Fig.2: typical voltage-current characteristic for a non-linear resistor

In reality, all practical resistors are non-linear because the electrical characteristics of all conductors are affected by environmental factors such as temperature. Many materials, however, closely approximate an ideal linear resistor over a desired operating region.

**Ohm’s Law: Solving for Current**

A simple electric circuit is shown in pictorial form in figure 3 so that you can see the physical relation of the several components. Generally speaking, schematic diagrams rather than pictorial diagrams are used in electronics work. The diagram shown in Figure 4 represents schematically the pictorial drawing in figure 3.

Fig.3: Pictorial Diagram of Simple Electric Circuit

Fig.4: Schematic Diagram of Series Circuit

Observe the polarity of the ammeter connections in figure 4. note that the positive terminal of the ammeter connects to the positive terminal of the battery, while the negative terminal connects to the resistor: Note also that the ammeter is connected in series with the resistor so that all the current in the circuit must pass through it. Because ammeters have very low resistance, they do not materially increase the circuit resistance. If an ammeter were accidentally connected across (in parallel with) the battery or resistor, a very large current would momentarily flow and would likely to damage the meter.

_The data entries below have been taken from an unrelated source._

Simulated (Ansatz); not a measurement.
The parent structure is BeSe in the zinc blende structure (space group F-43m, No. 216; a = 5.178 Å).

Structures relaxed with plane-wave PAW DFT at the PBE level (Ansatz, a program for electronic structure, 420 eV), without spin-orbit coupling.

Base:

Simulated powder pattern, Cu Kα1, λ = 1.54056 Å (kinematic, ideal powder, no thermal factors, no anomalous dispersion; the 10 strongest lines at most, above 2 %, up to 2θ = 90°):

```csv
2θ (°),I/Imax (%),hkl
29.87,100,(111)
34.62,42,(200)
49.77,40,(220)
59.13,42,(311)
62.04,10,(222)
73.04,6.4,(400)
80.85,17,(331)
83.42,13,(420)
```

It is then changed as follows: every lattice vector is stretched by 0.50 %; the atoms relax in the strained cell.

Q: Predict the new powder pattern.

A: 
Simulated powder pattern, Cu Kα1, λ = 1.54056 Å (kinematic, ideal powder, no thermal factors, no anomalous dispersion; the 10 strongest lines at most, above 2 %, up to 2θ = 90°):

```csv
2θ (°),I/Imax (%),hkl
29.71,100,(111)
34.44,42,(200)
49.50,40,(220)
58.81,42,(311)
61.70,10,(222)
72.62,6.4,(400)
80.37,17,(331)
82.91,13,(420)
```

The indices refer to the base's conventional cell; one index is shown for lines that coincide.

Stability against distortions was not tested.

Connected across the battery is a voltmeter to read the battery voltage. Because voltmeters are normally very high resistance instruments, they do not draw any significant amount of current from the battery. Observe the polarity of the voltmeter connections. The positive lead connects to the positive terminal of the battery, while the negative lead connects to the battery’s negative terminal. A very important rule to remember is that voltmeters are always connected in parallel with a voltage source or load, while ammeters are always connected in series with the circuit or load.

Here is an example to illustrate how Ohm’s law can be used to solve for the current in a series circuit.

**Ohm’s Law Example 1**

Determine the current in a simple series circuit shown in figure 4 from the information given?

**Solution**

Use the Ohm’s law formula for finding current:

$I\text{=}\frac{E\text{ }}{R}$

Substitute known values into the formula:

$I=\frac{12\text{ }}{3}=4A$

Therefore, 12 V connected across a resistance of 3Ω results in a current of 4 A through the resistor. In this case, the ammeter will read 4A.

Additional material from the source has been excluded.